Reply Mon 10 Jan, 2005 10:50 am
Former Hillary Clinton campaign official indicted

WASHINGTON (AP) -- Sen. Hillary Rodham Clinton's former finance director has been indicted on charges of filing fictitious reports that misstated contributions for a Hollywood fund-raising gala for the senator, the Justice Department said Friday.

The indictment, rare for a political campaign, was unsealed in Los Angeles charging David Rosen with four counts of filing false reports with the Federal Election Commission. The charges focus on an August 12, 2000, dinner and concert supported by more than $1.1 million in "in-kind contributions" -- goods and services provided for free or below cost. The event was estimated to cost more than $1.2 million.

The FBI previously said in court papers that it had evidence the campaign deliberately understated its fund-raising costs so it would have more money to spend on her campaign. The indictment refers to Clinton only as "Senator A."

While the event allegedly cost more than $1.2 million, the indictment said, Rosen reported contributions of about $400,000, knowing the figure to be false.

The indictment charged that he provided some documents to an FEC compliance officer but withheld the true costs of the event and provided false documents to substantiate the lower figure.

In one instance, Rosen delivered a fraudulent invoice stating the cost of a concert associated with the gala was $200,000 when he know that figure was false, according to the indictment. The actual cost of the concert was more than $600,000.
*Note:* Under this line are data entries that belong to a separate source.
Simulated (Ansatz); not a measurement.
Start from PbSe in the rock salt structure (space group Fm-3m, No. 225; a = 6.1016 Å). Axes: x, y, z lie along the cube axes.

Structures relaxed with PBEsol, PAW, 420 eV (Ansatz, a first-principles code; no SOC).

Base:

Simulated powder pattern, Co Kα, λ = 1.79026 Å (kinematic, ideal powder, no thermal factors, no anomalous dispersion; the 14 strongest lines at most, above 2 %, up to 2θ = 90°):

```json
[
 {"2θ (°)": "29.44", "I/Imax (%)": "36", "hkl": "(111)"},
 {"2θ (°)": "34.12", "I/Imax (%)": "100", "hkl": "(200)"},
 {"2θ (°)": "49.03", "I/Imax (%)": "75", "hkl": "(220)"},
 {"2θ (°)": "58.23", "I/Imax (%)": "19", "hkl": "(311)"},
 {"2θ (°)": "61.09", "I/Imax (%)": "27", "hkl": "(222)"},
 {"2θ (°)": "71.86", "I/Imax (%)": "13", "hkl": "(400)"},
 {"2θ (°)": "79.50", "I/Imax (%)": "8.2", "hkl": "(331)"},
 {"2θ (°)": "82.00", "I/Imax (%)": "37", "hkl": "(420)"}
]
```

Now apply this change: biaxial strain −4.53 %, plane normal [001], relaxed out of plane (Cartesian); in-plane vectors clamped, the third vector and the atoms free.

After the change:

Each of the four counts of making a false statement carries a maximum penalty of up to five years in prison and up to $250,000 in fines upon conviction.

Rosen's attorney, Paul Mark Sandler, did not return a call asking for comment. Mrs. Clinton's lawyer on campaign finance matters, David Kendall, had no immediate comment.

The businessman who hosted the event, Peter Paul, has told federal authorities that it cost more than $1 million and that he had been surprised when he saw that most of the contributions were not reported.

The money raised at the fund-raiser went to Mrs. Clinton's campaign, the Democrats' national Senate campaign organization and a state Democratic party committee.

The joint fund raising made the rules more complicated, because the gala raised both "hard money" -- funds given to candidates subject to federal limits -- and unlimited "soft money" that was unregulated and unlimited under the former campaign finance law.

If the the cost of the event was underreported, the committee would have spent less of the coveted hard money, contributions that unlike soft money could be used to cover Clinton's campaigning costs.

Federal law governing such joint fund-raisers was designed to prevent joint committees from circumventing restrictions on the contributions given directly to candidates.

Most allegations of campaign finance irregularities are handled administratively through the FEC, although the Justice Department has investigated such matters in the past.

During President Clinton's administration, a Justice Department campaign finance task force charged more than two dozen individuals and two corporations with fund-raising abuses from the 1996 election cycle. Many of the charges involved Democratic fund raising.

In addition to his Clinton effort, Rosen has raised money for several other high-profile Democratic candidates, including former presidential hopeful Wesley Clark. Most recently, he was named to the fund-raising team of Donnie Fowler, a candidate for the Democratic National Committee chairmanship.

[Nelson]HA-HA[/Nelson]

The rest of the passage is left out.